Coming to you at the intersection of book and tapestry, the seventy-ninth issue of our National Magazine Award–winning quarterly is embroidered from head to toe—using precisely 133,095 stitches of thread—with the art of Marta Monteiro. Inside this tactile, textile, tangerine-backdropped, cloth-bound art object are nine new stories, three fresh novel excerpts, six timely letters, an essay as sharp as a blade, a stunningly surreal slice of a graphic novel by Patrick Keck, and a shockingly beautiful, hot-pink suite of Mary Magdalenes painted by Leanne Shapton.
As your fingers caress the raised topography of this issue’s beyond-belief weave, marvel at a story by Joseph Earl Thomas in which time stops mid-dunk; a novel excerpt by Helen DeWitt and Ilya Gridneff in which invented languages make a play; a story by Ahmed Naji that circles Cairo rap clashes; a captivating, climate-terror portrait of a story by T.C. Boyle; three totally crisp, sentence-gem-adorned stories by Diane Williams; dazzling letters by Jac Jemc, Meng Jin, Rebekah Bergman, and so much more!
Blow a kiss goodbye to summer, and brush your hands over the neon-threaded landscape of Issue 79 to feel a magazine that, both inside and out, is truly like no other.
Rita Bullwinkel is the author of Headshot and Belly Up, a story collection that won the Believer Book Award. She is a 2022 recipient of a Whiting Award, the editor of McSweeney's Quarterly, a contributing editor at NOON, and the Picador Guest Professor of Literature at Leipzig University in Germany, where she teaches courses on creative writing, zines, and the uses of invented and foreign languages as tools for world building.
This is a beautiful thing, the embroidered cover gave it an extra star straight away.
My favourite pieces were by the big-hitters. TC Boyle with his tale of a Cold Summer and the extract from Helen DeWitt & Ilya Gridneff's Your Name Here. I'm looking forward to reading that baby.
This was my first time reading one of these McSweeney’s compilations and even if I had totally hated it, it still would have been worth buying since it’s one of the most gorgeous books I own. Luckily, it was actually very enjoyable and I came away from it with a few new authors to look forward to. The short story selections are a mixed bag, as expected, and the 2 biggest highlights are the ones from the biggest names (T.C. Boyle and Helen DeWitt), but I was surprised at the overall quality of the rest of the batch. There’s nothing here that I would consider bad, although some of the autofiction was a bit too diaristic for me, and there are at least 4 or 5 very good stories, as well as a comic with some really fantastic illustrations.

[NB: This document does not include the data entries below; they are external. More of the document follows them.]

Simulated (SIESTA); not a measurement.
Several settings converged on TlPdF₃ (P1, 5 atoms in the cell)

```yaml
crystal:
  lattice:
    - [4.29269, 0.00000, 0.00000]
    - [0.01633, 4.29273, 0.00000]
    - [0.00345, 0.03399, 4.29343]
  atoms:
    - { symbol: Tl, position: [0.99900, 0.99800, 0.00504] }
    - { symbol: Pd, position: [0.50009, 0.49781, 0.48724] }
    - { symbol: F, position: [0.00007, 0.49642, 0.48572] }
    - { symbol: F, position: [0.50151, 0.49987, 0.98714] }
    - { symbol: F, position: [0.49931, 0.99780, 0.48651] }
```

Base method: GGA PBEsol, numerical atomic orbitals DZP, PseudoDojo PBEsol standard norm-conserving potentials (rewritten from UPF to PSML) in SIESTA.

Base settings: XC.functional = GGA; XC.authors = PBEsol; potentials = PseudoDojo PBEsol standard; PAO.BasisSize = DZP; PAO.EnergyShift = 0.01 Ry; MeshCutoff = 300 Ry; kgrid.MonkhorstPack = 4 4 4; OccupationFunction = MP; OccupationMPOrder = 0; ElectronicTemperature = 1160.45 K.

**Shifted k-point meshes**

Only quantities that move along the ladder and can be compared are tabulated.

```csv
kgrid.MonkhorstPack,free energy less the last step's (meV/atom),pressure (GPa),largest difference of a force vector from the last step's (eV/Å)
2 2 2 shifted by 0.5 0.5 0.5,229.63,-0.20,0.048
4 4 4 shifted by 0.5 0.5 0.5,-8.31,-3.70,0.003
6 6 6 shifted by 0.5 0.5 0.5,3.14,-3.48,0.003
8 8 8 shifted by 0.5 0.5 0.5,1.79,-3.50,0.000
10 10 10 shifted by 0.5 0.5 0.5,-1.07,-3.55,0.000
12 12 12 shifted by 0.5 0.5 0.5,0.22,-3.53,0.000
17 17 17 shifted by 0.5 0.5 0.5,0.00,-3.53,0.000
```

Looking forward to reading more of these, and to reading the Helen DeWitt novel that was previewed in this one.
Worth wading through everything here for Joanna Rupcco’s “Places That Have Never Been,” which is an awesome story with even better use of language, beautiful language, unique language.
I am a subscriber, since the second number, so my main suggestion for you is just subscribe. That said, this was a decidedly mixed edition as far as I'm concerned.
I enjoyed reading the letters, though none of them was a killer. I'll admit that the Letters section is often the weirdest and most intriguing part of the volumes that have them. McSweeney's letters are an art form.
The cover is lovely, and I think it's the only stitched cloth hardback they've ever done. Liked that a lot.
I am often unsure what to make of T.C. Boyle pieces, because I sense axes grinding in the background. But the writing and execution are generally excellent, and "Cold Summer" followed that pattern. It's a decidedly complex piece, which I admired.
My favorite piece is "The Case of the Missing Liver" by Ahmed Naji.
It is perhaps unfair to judge an excerpt the way one would judge a complete piece, but I actively disliked Dewitt & Gridneff's Your Name Here, even though it felt like it should be my cup of joe.
And what cost this volume a star was the two other pieces that didn't work for me at all, at all. That's more misses than I usually experience in McSweeneyopolis, but I still enjoyed the issue nonetheless.
Am I writing the first review of this? Ok I am a fan of these quarterly books which are always of a different design and shape and I always wonder, how can they follow up on this gorgeous design? And somehow they always do. This issue had an embroidered cover spine and back cover, done! Just wow, beautiful to hold and gaze upon, why not judge a book by its cover? So the stories inside, for me, are always page turners. New fiction by talented authors. I’m not going to review each story, read it yourself! Thank you McSweenys for always outdoing yourselves and sending me such beautiful books and writing.
This is your quarterly reminder to subscribe to literary magazines that go out of their way to make incredible art and feature incredible writers, especially if they highlight TC Boyle on a regular basis.
Receiving my McSweeney’s quarterly is always a treat, but opening this beautifully embroidered volume was extra special. The short story by T.C. Boyle is a standout.
My favorite literary quaterly review has reached issue number 79! Although McSweeney's Quarterly Corned is usually above par this issue was a little dull. Unfortunately there was only one really good story that I have to mention: Cold Summer by T.C. Boyle. So, the second issue in a row that was mediocre. Hope the next one improves!